As I said to George - these photographs deserve a booklet Robert.
Those hills, the history of the land and how it was carved, then worn, the wall, it is all vastly beautiful. Yes, breathing space. I long to stand and walk and sit there (and lie down, truth be told).
More great photos, Robert. The inclined plane photo is terrific! That was actually one of the most interesting geological sites of the trip. As for the title, "Breathing Spaces," which you have given to two of the photos, that's a good summary of why many of us do these walks. We need breathing space that often seems constricted in the other facets of our lives.
Ahh..I just want to sit down there and look at views...beautiful..thanks for sharing!
Lovely pics,SW. "Breathing Space" The two words say it all. Thank you for sharing. Rebecca
Isobelle's lady here: Is the land indicative of what would have been seen at the time of the Romans or do historians believe that it was forested? Just lovely photographs. Thank you. Living vicariously through you....
Wonderful photographs of magical spaces, Robert. Makes me wonder how many of my ancestors might have 'breathed' there. Aren't you blessed to live and breathe on this part of our planet?
What an indulgence Solitary Walker, your fine photography, expressing all means of the Natural World, shimmeringly green from all the rain that Britains Sky cloulds produce and a truly sound and detailed description of your rambles.
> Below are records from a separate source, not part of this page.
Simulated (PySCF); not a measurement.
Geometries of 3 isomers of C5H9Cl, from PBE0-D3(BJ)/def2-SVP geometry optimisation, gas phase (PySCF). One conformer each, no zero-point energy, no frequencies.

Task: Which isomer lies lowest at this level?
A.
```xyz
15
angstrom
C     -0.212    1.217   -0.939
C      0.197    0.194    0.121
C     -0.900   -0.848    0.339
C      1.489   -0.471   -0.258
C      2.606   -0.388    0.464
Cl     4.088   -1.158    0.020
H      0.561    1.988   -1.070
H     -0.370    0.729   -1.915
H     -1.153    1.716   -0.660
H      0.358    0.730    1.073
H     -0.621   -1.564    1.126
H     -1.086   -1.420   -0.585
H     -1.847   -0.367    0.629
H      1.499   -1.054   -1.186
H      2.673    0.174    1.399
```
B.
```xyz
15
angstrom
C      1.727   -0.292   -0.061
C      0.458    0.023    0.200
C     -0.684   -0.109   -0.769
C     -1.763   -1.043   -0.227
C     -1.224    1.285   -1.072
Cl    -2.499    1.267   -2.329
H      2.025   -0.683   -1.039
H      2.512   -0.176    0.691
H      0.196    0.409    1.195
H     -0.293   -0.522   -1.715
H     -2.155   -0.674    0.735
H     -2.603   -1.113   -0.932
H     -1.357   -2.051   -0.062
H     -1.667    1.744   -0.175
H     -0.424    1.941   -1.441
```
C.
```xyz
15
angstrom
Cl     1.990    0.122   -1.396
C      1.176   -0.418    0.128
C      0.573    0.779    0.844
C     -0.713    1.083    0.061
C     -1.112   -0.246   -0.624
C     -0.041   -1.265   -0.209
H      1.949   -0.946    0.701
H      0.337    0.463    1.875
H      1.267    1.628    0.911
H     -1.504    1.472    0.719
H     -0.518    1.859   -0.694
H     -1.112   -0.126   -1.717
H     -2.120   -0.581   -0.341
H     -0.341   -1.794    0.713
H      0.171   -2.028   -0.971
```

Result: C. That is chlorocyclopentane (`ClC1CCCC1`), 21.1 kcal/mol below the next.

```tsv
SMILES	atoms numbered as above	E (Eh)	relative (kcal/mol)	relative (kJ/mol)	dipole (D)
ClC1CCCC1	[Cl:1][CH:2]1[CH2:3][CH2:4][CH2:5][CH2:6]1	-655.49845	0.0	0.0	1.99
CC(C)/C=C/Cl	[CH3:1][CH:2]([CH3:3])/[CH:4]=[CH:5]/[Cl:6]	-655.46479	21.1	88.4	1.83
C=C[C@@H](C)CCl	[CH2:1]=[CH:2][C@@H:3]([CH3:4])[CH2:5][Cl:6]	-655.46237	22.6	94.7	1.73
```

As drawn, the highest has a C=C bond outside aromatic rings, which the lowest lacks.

Don't see things like that around here! Your pictures made me think of the TV show "Game of Thrones" which I just started watching--lots of stone work settings.
Love that word "sequestered". Those Romans: among all that empire-building and nastiness, they left us with some splendid words.
Great photos of the wall. Considering walking this next year. "Breathing Space" I think adequately sums it up!
Thanks one and all for these valued comments. The idea of 'breathing spaces' seems to have touched a chord. We certainly need these kinds of big, open, windswept green spaces in all of our lives - to give our frenetic minds a rest, to escape from the demands of societal pressures and day-to-day routine, to give ourselves chance to reconnect with nature. And to remain sane, in fact.